This piece was written by B.K. prior to the release of Day Men #3 yesterday. That being said, the information contained herein is still of value, as it is essentially a review of the comics for the purpose of informing you, the reader, on what you should consider purchasing, at least as far as this art form is concerned.
—D. Alexander, The Editor
Trust me, I know how difficult it is to keep up with serial comics. Once they start coming out you either find yourself repeatedly asking after that elusive Issue #5, waiting until the release of the first trade paper back, or just throwing your hands up in despair. So, in the case of the amazing Day Men, my loss is your gain. So far, there are only two issues you need to find.
The first issue of this supernatural, neo-noir adventure came out in July 2013. That issue sold out and BOOM! Studios had to reprint it by September, and then the second issue was delayed until December. Issue three is slated to drop March 5th. This means you should have the time to find and devour those two issues before the third one. (Controversial Tip: Go digital. They don’t run out as easily.)

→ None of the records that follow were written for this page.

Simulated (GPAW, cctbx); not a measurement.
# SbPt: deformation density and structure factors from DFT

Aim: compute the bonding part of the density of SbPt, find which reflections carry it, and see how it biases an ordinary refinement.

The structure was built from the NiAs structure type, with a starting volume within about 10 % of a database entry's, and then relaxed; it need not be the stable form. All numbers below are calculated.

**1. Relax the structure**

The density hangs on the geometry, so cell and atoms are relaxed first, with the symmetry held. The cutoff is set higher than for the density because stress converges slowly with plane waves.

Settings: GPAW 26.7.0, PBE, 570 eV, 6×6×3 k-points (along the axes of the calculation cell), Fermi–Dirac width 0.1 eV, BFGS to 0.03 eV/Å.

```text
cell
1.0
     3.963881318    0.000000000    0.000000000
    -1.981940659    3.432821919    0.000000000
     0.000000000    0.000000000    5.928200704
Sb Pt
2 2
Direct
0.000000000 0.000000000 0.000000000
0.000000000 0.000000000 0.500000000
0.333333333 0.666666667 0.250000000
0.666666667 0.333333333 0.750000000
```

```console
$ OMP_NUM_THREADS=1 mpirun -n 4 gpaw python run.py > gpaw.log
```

Day Men was created by Matt Gagnon (Freelancers) of BOOM!, and he’s co-writing it with Michael Alan Nelson (DC’s Supergirl). The artist in charge of bringing the attractive cast of characters and the tantalizing world to life is Brian Stelfreeze. Stelfreeze is known mainly for his cover art, but he drew plenty of panels for Marvel’s Domino and DC Wildstorm’s Matador. He hasn’t done a full series like this for nearly a decade, but perhaps this is because he really pours his all into what he does.
The story centers around David Reid, one of the titular Day Men. He’s recently begun working for the powerful Virgo family, paying off whoever needs to be paid, retrieving relatives who have gone on wild benders, and guarding precious resources. If this all seems like the makings of a crime drama, you’re not wrong. It’s just that these “50 Families”—of which the Virgos and their rivals the Ramses are two—are undercover vampire covens. David is a highly-trained enforcer who works in the day while his employers are doing their necessary hibernation. But aside from that he seems like a pretty average guy. I think that’s a good part of his charm. He’s quick-witted, but he’s young and he clearly doesn’t know everything. He’s brave and can take of himself, but he also shows a realistic amount of fear in certain situations. And there’s a lot more to his backstory than we have yet seen.
As for his vampire bosses, these are vamps the way they should be. They are potent, charismatic, and dangerous—despite their weakness in the sun. They can kill people easily, and sometimes they do. But apparently they have decided to live in the world of humans and thus hide their true nature to use their longevity to their advantage. I really appreciate that they are impressive but not invincible. This is a world of both designer suits and designer fireproof coffins. One feels that a power struggle within the families, or with outsiders, could result in actual destruction.
These vampires, like people, are also individuals as much as they are supernatural creatures. Some of them are more moral than others, some are using their power industriously, and some have gone the way of deadly hedonism. None of them strike me as that caring or altruistic, but it seems they can form emotional attachments. Because the readers follow David around, there is a bias toward the Virgos. He sides with the them, so we’ll probably be doing likewise. The head of the Ramses family also seems to have a nasty habit of indulging his more violent desires. But, as we soon discover in Issue One, he isn’t the only one.
But this is where that neo-noir element comes in. Stelfreeze’s beautiful panels are full of shadows. Even in the daytime, there are always shadows. The art reinforces the idea that, despite the very clear divide between day and night for the vampires and the Day Men, nothing in this story is really black and white. Reading these two issues, I found myself wary of what goals the Virgos professed and I only really trusted what David said. But there’s plenty that he’s not saying as well. So while the art itself provides more clues to work with in these jam-packed issues, I have a lot of burning questions. Day Men is mystery, crime thriller, and vampire epic all rolled into one attractive package, and so far, it has been very much worth the wait.